Friday, January 27, 2017

Sa va sans dire

What is the writer's intent when composing? In concert with that generalized question, what is your intent when you compose? And in the spirit of your wish to keep matters clear and direct, is their a difference in your intent when you compose fiction and when you compose nonfiction such as a review, essay, or some aspect of memoir?

To add ingredients to this goulash, there is this question: Which is more meaningful to you, the dramatic principles of invention so far as you have learned them to date, or the observations of factual accuracy as you observe that quality to be.

You could also add this question: What were you looking for when you began to realize how reading could be a path you could follow, leading you from the constraints of your early age?  Didn't reading hold out the promise, then provide the fulfillment of escape from boredom and the conventional constraints of your early years?

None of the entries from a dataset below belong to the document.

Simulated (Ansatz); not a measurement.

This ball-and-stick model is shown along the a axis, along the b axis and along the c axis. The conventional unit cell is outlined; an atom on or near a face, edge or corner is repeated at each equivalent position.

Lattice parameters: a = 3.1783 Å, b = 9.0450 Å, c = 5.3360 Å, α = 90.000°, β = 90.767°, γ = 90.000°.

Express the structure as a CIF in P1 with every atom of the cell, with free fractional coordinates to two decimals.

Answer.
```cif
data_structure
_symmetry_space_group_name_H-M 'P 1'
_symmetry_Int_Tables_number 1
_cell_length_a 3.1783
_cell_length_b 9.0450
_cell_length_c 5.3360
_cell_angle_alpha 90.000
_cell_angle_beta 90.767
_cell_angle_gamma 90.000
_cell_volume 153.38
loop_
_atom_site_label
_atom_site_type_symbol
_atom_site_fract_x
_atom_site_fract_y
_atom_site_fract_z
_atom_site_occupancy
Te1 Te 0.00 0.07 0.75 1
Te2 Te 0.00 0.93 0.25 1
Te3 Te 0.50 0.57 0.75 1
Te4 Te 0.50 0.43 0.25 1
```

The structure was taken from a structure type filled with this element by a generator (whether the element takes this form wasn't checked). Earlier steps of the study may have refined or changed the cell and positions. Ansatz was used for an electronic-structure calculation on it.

Indeed you read at first to escape the boredom inherent in your surroundings. Your getaway car, its engine revving, was story. You brought back enough from reading story to turn huge expanses of empty lots into jungles, oceans, mountain ranges and, at one point, the Anatolian Plain wherein you undertook replications of The Iliad and The Odyssey.  

Most, but not all, nonfiction offered you information, but little opportunity to use it without yourself becoming boring. When you have no tangible opportunity to use information except to spout it or, worse, pontificate with it, you become the very boredom you dread.

Now that you revisit the matter, you wished through reading to observe others in their attempts to escape boredom and constraint. When you were not reading, you tended to admire and gravitate toward adults and peers who did not appear to be boring. 

At some point, perhaps in observation of the peers you were drawn to, you began to realize that you were more often drawn to liars and those who exaggerated the circumstances in which they found themselves.

There was an entire part of you who orchestrated exaggerations and lies as an escape route from boredom. You were attracted to the reading life because it offered the continuous promise of escape. The side benefit came from fact-based narrative, which is to say nonfiction. If you had enough demonstrable data at your hands, you were simultaneously building acceptance for your exaggerations and outright lies.

Two major works of nonfiction, Mark Twain's Life on the Mississippi, and The Journals of Lewis and Clark, because of their frequent lapses into conversational presentation of information, became standards against which you judged work that made no bones about being invented. And Twain, thanks to his magnificent introduction of his main character, the Mississippi River, led you to suspect that factual data--or the pretense of factual data--could be used to manipulate readers and, indeed, other characters within the same narrative.

There was little question, early on, which path you should follow. Thanks to some fourth grade misdeeds involving simple mathematics and, later, eleventh grade fisticuffs with algebra, you had no difficulty setting aside thoughts of becoming an aeronautical engineer. So far as becoming a restaurateur was concerned, you could indulge your appetites for cuisine either at your mother's table or by dining out.

"You are one devious, manipulative son of a bitch," an older person named Lou, who also had literary interests, told you, "but are you devious and manipulative enough to be a writer?"

"Nous verons, n'est-ce pas," you responded.

"I didn't know you spoke French," Lou said.

You didn't then, you don't now, but sa va sans dire, you were manipulative and devious then, as you are now.